The Atlas of Birds: Diversity, Behavior, and Conservation. Mike Unwin, Princeton University Press, 2011. This one is a beautifully illustrated quick bird fact guide which is organized by habitat, classification, life histories, birds and humans, and conservation. Lots of great illustrations and maps.

Optics: Is there a birder in your life who has been very very good all year? Someone you really want to impress with an extravagant gift? If so, you should know that there’s a new mid-sized binocular in town.

Swarovski 8x30CL. The folks at Swarovski have finally introduced a mid-priced (about $1,000) binocular and it is nearly perfect. The 8x30CL is small enough to take anywhere. It is extremely bright, has great resolution, and is extremely comfortable to use. You give up a little in comparison to full-sized bins, but you gain a lot in comfort and convenience.  Give these and get a ton of points for being a great husband / wife / parent / boyfriend / girlfriend...

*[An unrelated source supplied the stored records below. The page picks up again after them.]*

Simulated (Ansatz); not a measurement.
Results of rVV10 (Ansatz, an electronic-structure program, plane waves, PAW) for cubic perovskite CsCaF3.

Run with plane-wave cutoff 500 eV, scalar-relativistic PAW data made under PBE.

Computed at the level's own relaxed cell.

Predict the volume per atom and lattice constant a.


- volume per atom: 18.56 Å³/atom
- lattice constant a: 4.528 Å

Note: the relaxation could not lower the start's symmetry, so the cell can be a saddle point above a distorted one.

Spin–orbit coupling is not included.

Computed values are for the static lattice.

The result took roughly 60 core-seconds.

Nikon Monarch 8x42 Not ready to shell out $1,000 for binoculars. Have no fear. You can do very well for a lot less. The Nikon Monarch 8x42 is waterproof, serves up a very sharp, bright image with good color and sells for about $280. This is my perennial top pick in this price range.

Leupold Yosemite 6x30 This may be the best entry level binocular ever. The image is shockingly good and they weight next to nothing. The price? About $90.

Flashlight: If you spend time outdoors you need a good flashlight. You need it to keep from tripping over a log in the dark. For reading a map or a field guide. To find your car keys or even your car. Or to signal for help. Get a good one because the cheap ones never work when you need them.

Olight T20 R5 LED I have a drawer full of flashlights but this is the one I reach for most often because it is small, it has three brightness levels, and it is made of aircraft aluminum so it is very tough.  The lowest level won't blow out your night vision.  The highest will illuminate your path for a good hunderd feet.  The LED emitter will last forever. Battery Junction (an internet retailer) offers it with a dozen batteries for about $53. Since this light requires a special battery, this is a very good deal.

Gifts are great, but most important is joy, love, and peace. I wish you all of these in abundance.